US President Donald Trump said his administration would be willing to launch a second strike on Venezuela if Acting President Delcy Rodriguez failed to co-operate on stopping the drug cartels.
“This isn’t a country that’s on the other side of the world. This isn’t a country that we have to travel 24 hours on an aeroplane. This is Venezuela which is in our area,” he told reporters aboard Air Force One.
“We were prepared to do a second strike if we needed. If they don’t behave, we would do a second strike.”
While Australia imports the bulk of its refined petrol from Asia, from places like Singapore, a tighter global supply of crude oil has historically been felt by consumers.
The last time Australian petrol prices spiked was in February and March 2022 after Russia’s Ukraine invasion, orchestrated by Vladimir Putin, led to sanctions which saw motorists paying more than $2.20 a litre for unleaded petrol.
That’s a lot more than the $1.80 a litre drivers now pay for unleaded in Australia’s major capital cities, and that’s following several years of high inflation.
The inflation crisis almost four years ago also coincided with petrol prices soaring at the fastest pace since 1990 when Iraq dictator Saddam Hussein ordered the invasion of Kuwait, leading to the first US-led Gulf War.
Before Maduro’s capture, the US Navy was blockading Venezuelan oil tankers from leaving.
The alternative could have been the likes of China, Russia or even Iran controlling Venezuela’s oil reserves which would have constrained the global supply, University of Technology Sydney industry professor and chief economist Tim Harcourt said, which explained why crude oil prices hadn’t soared.
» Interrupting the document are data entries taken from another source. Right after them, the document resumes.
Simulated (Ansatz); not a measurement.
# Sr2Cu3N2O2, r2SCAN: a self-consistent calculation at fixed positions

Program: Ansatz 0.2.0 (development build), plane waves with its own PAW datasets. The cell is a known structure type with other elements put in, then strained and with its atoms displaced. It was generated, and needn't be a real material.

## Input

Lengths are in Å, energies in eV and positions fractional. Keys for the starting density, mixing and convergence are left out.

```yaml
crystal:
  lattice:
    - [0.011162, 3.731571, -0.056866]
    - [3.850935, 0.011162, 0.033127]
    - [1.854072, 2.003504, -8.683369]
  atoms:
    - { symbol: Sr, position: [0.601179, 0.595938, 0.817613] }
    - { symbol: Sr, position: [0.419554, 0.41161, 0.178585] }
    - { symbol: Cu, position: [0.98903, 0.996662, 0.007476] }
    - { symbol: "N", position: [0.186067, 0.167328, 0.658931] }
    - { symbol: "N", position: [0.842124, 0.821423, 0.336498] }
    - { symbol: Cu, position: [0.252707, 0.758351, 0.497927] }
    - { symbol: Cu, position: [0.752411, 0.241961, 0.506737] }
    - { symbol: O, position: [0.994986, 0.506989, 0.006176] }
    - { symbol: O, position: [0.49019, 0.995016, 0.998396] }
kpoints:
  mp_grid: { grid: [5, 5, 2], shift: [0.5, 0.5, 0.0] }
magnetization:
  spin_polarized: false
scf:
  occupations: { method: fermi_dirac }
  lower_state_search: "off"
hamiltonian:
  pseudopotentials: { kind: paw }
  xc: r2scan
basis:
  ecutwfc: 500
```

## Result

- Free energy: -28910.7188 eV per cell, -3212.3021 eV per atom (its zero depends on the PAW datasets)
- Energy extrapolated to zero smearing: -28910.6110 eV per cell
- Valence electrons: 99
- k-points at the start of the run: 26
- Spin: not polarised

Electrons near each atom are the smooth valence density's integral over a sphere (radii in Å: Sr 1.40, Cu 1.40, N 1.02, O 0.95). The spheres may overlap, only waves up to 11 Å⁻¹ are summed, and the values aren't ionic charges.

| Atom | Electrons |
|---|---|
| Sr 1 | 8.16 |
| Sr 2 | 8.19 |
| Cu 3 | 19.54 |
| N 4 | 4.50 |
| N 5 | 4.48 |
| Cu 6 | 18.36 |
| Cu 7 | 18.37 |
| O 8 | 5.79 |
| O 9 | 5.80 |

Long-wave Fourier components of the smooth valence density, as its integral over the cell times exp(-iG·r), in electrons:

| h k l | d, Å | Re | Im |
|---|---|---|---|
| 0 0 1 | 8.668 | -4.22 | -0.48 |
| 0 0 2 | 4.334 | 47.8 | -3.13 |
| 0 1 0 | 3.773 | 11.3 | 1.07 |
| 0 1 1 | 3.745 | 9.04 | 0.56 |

“They might be relieved in some ways,” Professor Harcourt told The Nightly.
“The question is do you have an OPEC-type arrangement between the old Venezuelan regime and China and Iran and Russia or do you have a new regime where there’s probably going to be more ready supply in the long run.
“China or Russia or Iran could have got hold of the oil reserves and that could have caused a spike.”
China is the biggest buyer of oil from Venezuela’s State-owned Petróleos de Venezuela SA or PDVSA.
But under international law, the United States doesn’t have the power to dictate to Venezuela who it can and can’t sell its oil to.
“It’s not American oil, it’s Venezuelan oil and America has absolutely no legal claim over it,” University of Sydney international law lecturer Tamer Morris told the ABC.
“The United States has absolutely no legal claim to control or to seize Venezuela.
“It’s their oil resources: they have every right they wish to do with it and if they decide not to include the United States, that is their legal right.”